Fortunately for the Twins and their three-time batting champion, the question is only a hypothetical. But it's interesting nevertheless: If the 2001 draft were held under 2013 rules, would Joe Mauer be a Twin today?
Yes, insists Terry Ryan, the general manager who authorized the $5.15 million bonus it took to sign the St. Paul catcher; Mauer was the player the Twins preferred all along, he said. But the industry consensus at the time was that Southern California righthander Mark Prior was one of the best pitching prospects in baseball history, and Georgia Tech third baseman Mark Teixeira was a better hitter than Mauer. Trouble was, both were represented by super agent Scott Boras, both wanted huge contracts and were willing to hold out to get them, and Prior had made it clear he wouldn't sign with the Twins, who owned the No. 1 pick.
But today? The players would have far less leverage, negotiations would last only about six weeks, no prospect could sign a major league contract (as Prior and Teixeira did), and the money they received — $10.5 million in Prior's case, counting guaranteed major league money, a record that stood until Steven Strasburg entered the draft in 2009 — would be severely restricted. "The early returns on the system we have now show that the quote-unquote superstar players are affected the most by the [2012] changes," said John Manuel, editor of Baseball America magazine, which closely covers the draft and all levels of pro and amateur baseball. "Basically, it's no longer realistically possible for a superstar to get outrageous money."
Which is fine with the Twins. When Major League Baseball's amateur draft convenes on Thursday, teams will operate for a second season under strict limits on bonus money, rules that changed strategies, shuffled draft boards and sped up the draft-and-sign process last year. But from the Twins' point of view, the new "slotting" guidelines simply made their competitors play under the same rules the Twins had followed all along.
"In our humble opinion, we were getting killed by teams who were taking advantage of a bad system," said Mike Radcliff, the Twins vice president for player personnel, who oversees, along with scouting director Deron Johnson, the team's draft preparations. "We were getting killed because we tried to follow rules that others ignored. Now it's more about who does the best job of scouting. It's more of a level playing field."

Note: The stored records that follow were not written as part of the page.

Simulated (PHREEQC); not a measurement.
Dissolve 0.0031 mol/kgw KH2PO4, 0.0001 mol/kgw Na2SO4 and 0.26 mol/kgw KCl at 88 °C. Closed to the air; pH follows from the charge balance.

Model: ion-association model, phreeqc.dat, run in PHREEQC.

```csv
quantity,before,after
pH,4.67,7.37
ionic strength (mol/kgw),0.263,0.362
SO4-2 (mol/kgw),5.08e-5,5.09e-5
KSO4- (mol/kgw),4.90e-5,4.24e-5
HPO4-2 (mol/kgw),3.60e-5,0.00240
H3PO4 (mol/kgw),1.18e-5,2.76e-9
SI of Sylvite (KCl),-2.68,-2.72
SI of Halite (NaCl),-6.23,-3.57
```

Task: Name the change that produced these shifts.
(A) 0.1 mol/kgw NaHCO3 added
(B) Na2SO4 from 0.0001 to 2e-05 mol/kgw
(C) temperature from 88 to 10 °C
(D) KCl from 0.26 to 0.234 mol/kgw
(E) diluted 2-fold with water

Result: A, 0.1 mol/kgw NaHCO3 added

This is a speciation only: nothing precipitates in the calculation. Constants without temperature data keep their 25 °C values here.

Well, not for the franchise-altering players at the top of the draft, who can no longer expect to stretch the size of the bonus record. Strasburg received a guaranteed $15.1 million from the Nationals when the righthander was selected No. 1 in 2009, and outfielder Bryce Harper signed a $9.9 million contract the following year, but "if another Strasburg comes along, he's not going to get anywhere near $15 million, and if a Harper is drafted now, he'd get a lot less than $10 million," Manuel said. "You can't tie up all your bonus money in one guy, even if he's a franchise guy."
That's because of the bonus pool and "slotting." Each draft pick is assigned a recommended bonus, from $7.79 million for the overall No. 1 this year, to $135,300 for the last player taken in the 10th round. A team can spread its money around any way it likes, but if it spends more than its recommended 10-round total — $8.3 million for the Twins this year, for instance — it must pay a penalty, first in a "luxury tax" on the overage. It a team exceeds its slot amount by more than 5 percent, it forfeits its first-round pick in the following year's draft, a penalty few teams are expected to risk. Go over by 10 percent, and lose two first-round picks.
"Teams did a good job of identifying who would sign and for how much, and who would be a signability problem," Manuel said. "Signability is more important now than ever," because there is no advantage to not signing a draftee; teams forfeit the allowance for any unsigned player.